2

I'm posting to see if anyone has a solution or can provide some guidance on modelling some data in order to be used in azure search.

The problem domain

I am currently using DocumentDB to model some data which I would like to search. My document, which I shall call "Entity A" at the moment looks something like:

{
 _id,                          //key - Guid
 name,                         //searchable - String
 description,                  //searchable - String
 tags: [ "T1", "T2", ...]      //facet - Collection(String)
 locations: [
   {
      coordinate,              //filter - GeoLocation (lat & long)
      startDateTime,           //filter - DateTimeOffset
      endDateTime              //filter - DateTimeOffset
   },
   ...
  ]
 ...
},
...

Relationships: tags 0...n Entity A & locations 0...n Entity A

Flattening Entity A and setting up a simple index and query for name, description and facet for tags is fine and working great.

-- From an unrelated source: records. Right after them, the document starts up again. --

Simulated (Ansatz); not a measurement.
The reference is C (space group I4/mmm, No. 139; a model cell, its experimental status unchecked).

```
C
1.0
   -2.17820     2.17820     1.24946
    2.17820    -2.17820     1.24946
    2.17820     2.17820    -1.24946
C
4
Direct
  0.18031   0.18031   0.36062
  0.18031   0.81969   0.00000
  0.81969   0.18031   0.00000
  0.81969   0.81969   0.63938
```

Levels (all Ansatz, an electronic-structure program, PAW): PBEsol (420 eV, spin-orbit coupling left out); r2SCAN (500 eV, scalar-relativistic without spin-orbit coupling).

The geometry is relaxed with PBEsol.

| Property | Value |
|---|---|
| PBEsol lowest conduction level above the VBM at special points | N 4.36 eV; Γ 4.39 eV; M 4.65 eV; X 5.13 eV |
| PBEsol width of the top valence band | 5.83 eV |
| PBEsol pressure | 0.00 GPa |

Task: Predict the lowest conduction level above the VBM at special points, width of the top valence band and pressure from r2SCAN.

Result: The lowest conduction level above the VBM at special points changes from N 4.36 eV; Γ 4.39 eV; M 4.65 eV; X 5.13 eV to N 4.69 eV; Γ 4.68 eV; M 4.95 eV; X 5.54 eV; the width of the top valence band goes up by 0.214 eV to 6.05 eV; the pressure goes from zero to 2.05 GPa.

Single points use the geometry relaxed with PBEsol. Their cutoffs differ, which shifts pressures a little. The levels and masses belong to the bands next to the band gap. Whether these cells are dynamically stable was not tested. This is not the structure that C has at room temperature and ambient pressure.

The problem lies in trying to add locations to index. Effectively what I want to search (in natural language) is: For a given term, find all the Entity As near a coordinate that overlap with x start date and y end date

From what I can find online - flattening the locations will only work if they become strings.

https://blogs.msdn.microsoft.com/kaevans/2015/03/09/indexing-documentdb-with-azure-seach/ https://learn.microsoft.com/en-us/azure/search/search-howto-index-json-blobs

This seems to lose the power of being able to perform geodistance, and date range queries.

Current Thoughts

Split the Entity A document into two collections

The new Entity A document:

   {
     _id,                          //key - Guid
     name,                         //searchable - String
     description,                  //searchable - String
     tags: [ "T1", "T2", ...]      //facet - Collection(String)
     ...
    },

and multiple location entities

{
  _id,
  documentId,                     //relates to Document._id
  coordinate,
  startDate,
  endDate
}

Questions:

Is it better to have two indices - one for the new Entity A and one for the locations and then join the results?

I think this is the Multitenant Search https://learn.microsoft.com/en-us/azure/search/search-modeling-multitenant-saas-applications

Does anyone know of an examples that implement this?

Pros

  • Think it will work

Cons

  • Would require two search hits for each query and then merging the results (this may or may not be ideal).

OR

Is is better to fully "invert" the Entity A and location entities, ie something like

{
  _id,
  documentDBId,                     //relates to Document._id
  coordinate,
  startDate,
  endDate,
  name,
  description,
  tags: []
  ...
}

Pros

  • Pretty flat already so should be easy to index and query
  • One search hit and no merging

Cons

  • For name, description, tags, etc it would required multiple updates if these changed.
  • Would get multiple results for the same "Entity A" if the date spanned multiple start and end dates

OR

Is there another option?

Thanks and I'm happy to clarify if needed

1 Answers1

0

I'd lean towards your second fully flattened or inverted option

{
  _id,
  documentDBId,                     //relates to Document._id
  coordinate,
  startDate,
  endDate,
  name,
  description,
  tags: []
  ...
}

My main argument for this is paging. If you have two searches and you want to return 10 results on a page, how many results do you ask each search for, and more importantly, where do you start your search for page 2?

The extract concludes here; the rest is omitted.